A motion to enter the case in the Commercial Court list was listed on January 21st.
Mr Geaney was not available for comment, but sources close to Mr Geaney said that the case also deals with his options over Elan shares and the deadline for exercising them. The options could be worth $20 million (€15.3 million) based on the company's current share price.
Elan has refused to comment on the case, but a spokeswoman for the company said yesterday: "Elan is confident that it has treated its former executive fairly and respectfully."
The former KPMG partner was chairman and chief executive of Elan until July 2002, when he resigned in the wake of a collapse in the company's shares.
He had led the company since 1997, when he succeeded company founder Mr Don Panoz as chairman.
He joined the company as executive vice-president with responsibility for strategic planning in 1987, having advised on its Nasdaq flotation in 1984.
After stepping down in 2002, he remained on as an adviser to the new chairman, Mr Garo Armen, for a further 12 months at his then base salary of $520,000. Mr Tom Lynch, the Elan vice-chairman, stepped down at the same time.
According to the company's 2002 annual report, Mr Geaney had options over almost 2.6 million Elan shares at an average subscription price of $17.65.
Elan shares are currently trading at over $26, implying that Mr Geaney's options could be worth in the region of $20 million assuming he has not exercised them.
Elan has not published any information on Mr Geaney's share options since he left the board, and declined to comment yesterday on whether he has exercised any options since 2002.
Elan's shares fell from more than €40 a share to close to $2 in the first six months of 2002. It followed suspension of trials of its Alzheimer's drug and queries about its accounting policies in the media. These led to a investigation by the Securities and Exchange Commission (SEC), which concluded late last year.
The company was subsequently turned around by Dr Armen and a new chief executive, Mr Kelly Martin. Shares in Elan rose steadily last year on the back of a stream of good news.

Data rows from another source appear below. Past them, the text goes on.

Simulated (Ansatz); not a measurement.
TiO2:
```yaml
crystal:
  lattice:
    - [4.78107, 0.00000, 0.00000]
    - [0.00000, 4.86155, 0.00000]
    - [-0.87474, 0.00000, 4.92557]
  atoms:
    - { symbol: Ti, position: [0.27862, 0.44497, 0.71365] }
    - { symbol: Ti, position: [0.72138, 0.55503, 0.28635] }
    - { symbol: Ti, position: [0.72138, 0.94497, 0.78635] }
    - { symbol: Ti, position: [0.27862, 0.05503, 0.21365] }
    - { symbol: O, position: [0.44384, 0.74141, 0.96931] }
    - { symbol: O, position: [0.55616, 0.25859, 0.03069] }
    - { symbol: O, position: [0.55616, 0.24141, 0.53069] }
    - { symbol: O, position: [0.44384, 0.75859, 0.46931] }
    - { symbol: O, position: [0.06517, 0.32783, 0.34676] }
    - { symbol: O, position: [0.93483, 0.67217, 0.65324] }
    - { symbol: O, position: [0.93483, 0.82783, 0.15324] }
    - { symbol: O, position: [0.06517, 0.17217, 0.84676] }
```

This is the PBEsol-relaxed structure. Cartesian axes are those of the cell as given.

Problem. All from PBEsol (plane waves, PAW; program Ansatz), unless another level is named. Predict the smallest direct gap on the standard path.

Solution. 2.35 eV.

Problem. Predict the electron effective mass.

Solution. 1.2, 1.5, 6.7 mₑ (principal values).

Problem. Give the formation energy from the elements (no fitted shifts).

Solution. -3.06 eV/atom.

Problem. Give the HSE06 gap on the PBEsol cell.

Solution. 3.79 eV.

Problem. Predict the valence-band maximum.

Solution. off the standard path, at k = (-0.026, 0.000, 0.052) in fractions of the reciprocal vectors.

In October last year, the company paid $75 million to settle a class action taken against it, Mr Geaney and other executives. The class action was taken by investors who lost money when Elan's shares collapsed in 2002.
The company also agreed to pay a $15 million civil fine to the SEC in return for the commission ending its investigation. The company said that it "will neither admit nor deny the allegations".